Persistence
All my writings tend to be about memory and loss, but also about sense of place and the strong link between the body and the physical (including landscape, trees, etc.) and (L)language. Every text alludes in some way to italianità ... whether by the use of an Italian word that just doesn't have an English equivalent, or by the infusion into the middle of a "lyric" poem on the ideas of Gramsci, Eco, or Pasolini, or by meandering musings on classical painting and landscape. Crossing the borders between different generic territories, each is to some extent a hybrid of poetry and essay.

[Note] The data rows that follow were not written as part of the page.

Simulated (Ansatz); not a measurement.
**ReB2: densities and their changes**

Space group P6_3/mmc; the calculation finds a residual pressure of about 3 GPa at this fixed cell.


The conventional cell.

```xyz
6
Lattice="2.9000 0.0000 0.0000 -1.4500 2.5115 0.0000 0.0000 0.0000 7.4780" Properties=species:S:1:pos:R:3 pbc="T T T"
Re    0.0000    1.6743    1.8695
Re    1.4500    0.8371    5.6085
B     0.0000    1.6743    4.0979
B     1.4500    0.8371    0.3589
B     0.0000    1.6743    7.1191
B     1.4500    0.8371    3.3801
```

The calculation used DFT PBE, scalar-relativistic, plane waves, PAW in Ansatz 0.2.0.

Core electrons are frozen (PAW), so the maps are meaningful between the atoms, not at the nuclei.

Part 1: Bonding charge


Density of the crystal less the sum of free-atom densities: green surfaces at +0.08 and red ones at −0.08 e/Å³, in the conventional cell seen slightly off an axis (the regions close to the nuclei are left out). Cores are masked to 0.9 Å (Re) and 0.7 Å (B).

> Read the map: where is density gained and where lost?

Diderot Books, Mendocino, 1994.
* "Persistence (or Words & Things)" is a prose-poem dealing with memory and loss, the intensity of artifacts, and notions of time as cyclic; a meditation on the relationship of an involuntary immigrant with her home town in the Old World, on the geography and topography of memory, on the relentless but Imaginary passage of time, and on the signature of the past embedded in material artifacts.
* "Arcisate" is about my mother's (and my) birthplace in Italy and her death there. The piece was inspired partly by Simone de Beauvoir's A Very Easy Death. "Arcisate" is about my relation to that small town in the Italian Alps which I left as a child but have never entirely separated from. It is about how objects and places bear witness to meaning and re-inscribe the past in us.
* "My California" is an essay-memoir which blends detailed personal ruminations about 1960's counter-culture style with speculations on the politics of style and of global culture. It is a portrait of myself and/as my age‑cohort, merged with a cultural history of the early stages of the emergence of a society where Image and Style replace older ideological vehicles such as rhetorical forms or social institutions.
* Dream Machines includes "Underground", a short piece that invokes and re-writes a passage from an earlier text (in Half‑Life, The Present Press, 1990); "Apparatus", a poem-essay inspired by the film Cinema Paradiso; "Verona", is about my family and personal relation to that city, its history and artifacts.
* "An Alphabet of Everyday Life" -- a manic structuro-arbitrary enumeration of the post‑modern woman's "life of the mind".
Three other poems are included. The design of Persistence reflects the cross-breeding of academic and lyrical writing that seems to be my life-project: My "original" words horizontal, the quotations vertical ... together they weave the work's fabric. The green cover echoes the insistent theme of trees, whose image in some form is rooted on almost every page.